D-lighted, I'm Sure

Jacob Carlborg doob at me.com
Fri Jan 18 20:30:25 UTC 2019

On 2019-01-18 15:29, Mike Parker wrote:
> Not long ago, in my retrospective on the D Blog in 2018, I invited folks 
> to write about their first impressions of D. Ron Tarrant, who you may 
> have seen in the Lear forum, answered the call. The result is the latest 
> post on the blog, the first guest post of 2019. Thanks, Ron!
> The blog:
> https://dlang.org/blog/2019/01/18/d-lighted-im-sure/

Regarding Dub. If you only have a project without any dependencies or 
perhaps only system dependencies already available on the system it 
might not add that much. But as soon as you want to use someone else D 
code it helps tremendously. Dub both acts as a build tool and a package 
manager. It will automatically download the source code for the 
dependencies, build them and handle the imports paths. As for JSON 
files, it's possible to use the alternative format SDL. One extremely 
valuable feature this has over JSON is that it supports comments.

To address some of the direct questions in the blog post:

"information about how I would go about packaging a D app (with GtkD) 
for distribution".

When it comes to distribution D applications there isn't much that is 
specific to D. Most of the approaches and documentation that applies to 
any native language would apply to D as well. There are two D specific 
things (that I can think of for now) that are worth mentioning:

* When you compile a release build for distribution, use the LDC [1] 
compiler. It produces better code. You can also add things like LTO 
(Link Time Optimization) and possibly PGO (Profile Guided Optimization).

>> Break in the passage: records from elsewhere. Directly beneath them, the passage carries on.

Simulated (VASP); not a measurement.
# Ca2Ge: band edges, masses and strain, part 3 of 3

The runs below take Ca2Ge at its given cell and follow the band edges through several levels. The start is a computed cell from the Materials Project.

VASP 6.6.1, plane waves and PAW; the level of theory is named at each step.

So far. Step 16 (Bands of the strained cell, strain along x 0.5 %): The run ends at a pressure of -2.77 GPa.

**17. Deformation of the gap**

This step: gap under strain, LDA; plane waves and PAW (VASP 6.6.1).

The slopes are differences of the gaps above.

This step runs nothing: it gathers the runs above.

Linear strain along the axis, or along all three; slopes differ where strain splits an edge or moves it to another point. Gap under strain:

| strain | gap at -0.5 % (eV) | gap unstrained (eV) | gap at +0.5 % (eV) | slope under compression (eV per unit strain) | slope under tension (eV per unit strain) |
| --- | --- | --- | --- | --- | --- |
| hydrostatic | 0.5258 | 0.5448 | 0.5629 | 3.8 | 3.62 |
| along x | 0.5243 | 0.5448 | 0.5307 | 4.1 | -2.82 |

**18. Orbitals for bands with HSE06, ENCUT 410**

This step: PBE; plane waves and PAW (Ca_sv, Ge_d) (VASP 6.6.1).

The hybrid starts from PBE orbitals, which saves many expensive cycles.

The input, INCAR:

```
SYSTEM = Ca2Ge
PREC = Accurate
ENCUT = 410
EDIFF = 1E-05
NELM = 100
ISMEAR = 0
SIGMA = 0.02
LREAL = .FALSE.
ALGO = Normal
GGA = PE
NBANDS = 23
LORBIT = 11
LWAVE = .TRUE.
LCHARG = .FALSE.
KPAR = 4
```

* If you have any static assets for you application, like images, sound 
videos, config files or similar, it's possible to embed those directly 
in the executable using the "import expression" [2] feature. This will 
read a file, at compile time, into a string literal inside the code.

Some more general things about distribution. I think it's more platform 
specific than language specific. I can only speak for macOS (since 
that's the main platform I use). There it's expected to have the 
application distributed as a disk image (DMG). This image would contain 
an application bundle. An application bundle is a regular directory with 
the ".app" extension with a specific directory and file structure. Some 
applications in the OS treats these bundles specially. For example, 
double clicking on this bundle in the file browser will launch the 
application. The bundle will contain the actual executable and and 
resources like libraries and assets like images and audio. In your case, 
don't expect a Mac user to have GTK installed, bundle that in the 
application bundle.

Then there's the issue of which versions of the platforms you want to 
support. For macOS it's possible to specify a minimum deployment target 
using the "MACOSX_DEPLOYMENT_TARGET" environment variable. This allows 
to build the application on the latest version of the OS but still have 
the application work on older versions.

On *BSD and Linux it's not that easy and Linux has the additional axis 
of distros which adds another level of issues. The best is to compile 
for each distro and version you want to support, but that's a lot of 
work. I would provide fully statically linked binaries, including 
statically linked to the C standard library. This way to can provide one 
binary for all version of and distros of Linux and you know it will 
always work.

"how to build on one platform for distribution on another (if that’s 
even possible)"

I can say that it's possible, but unless you're targeting a platform 
that doesn't provide a compiler, like mobile or an embedded platform, I 
think it's rare to need to cross-compile. I'll tell you way:

When building an application that targets multiple platforms you would 
need to test it at some point. That means running the application on all 
the supported platforms. That means you need to have access to these 
platforms. Usually a lot in the beginning when developing the 
application and in the end when doing final verification before a release.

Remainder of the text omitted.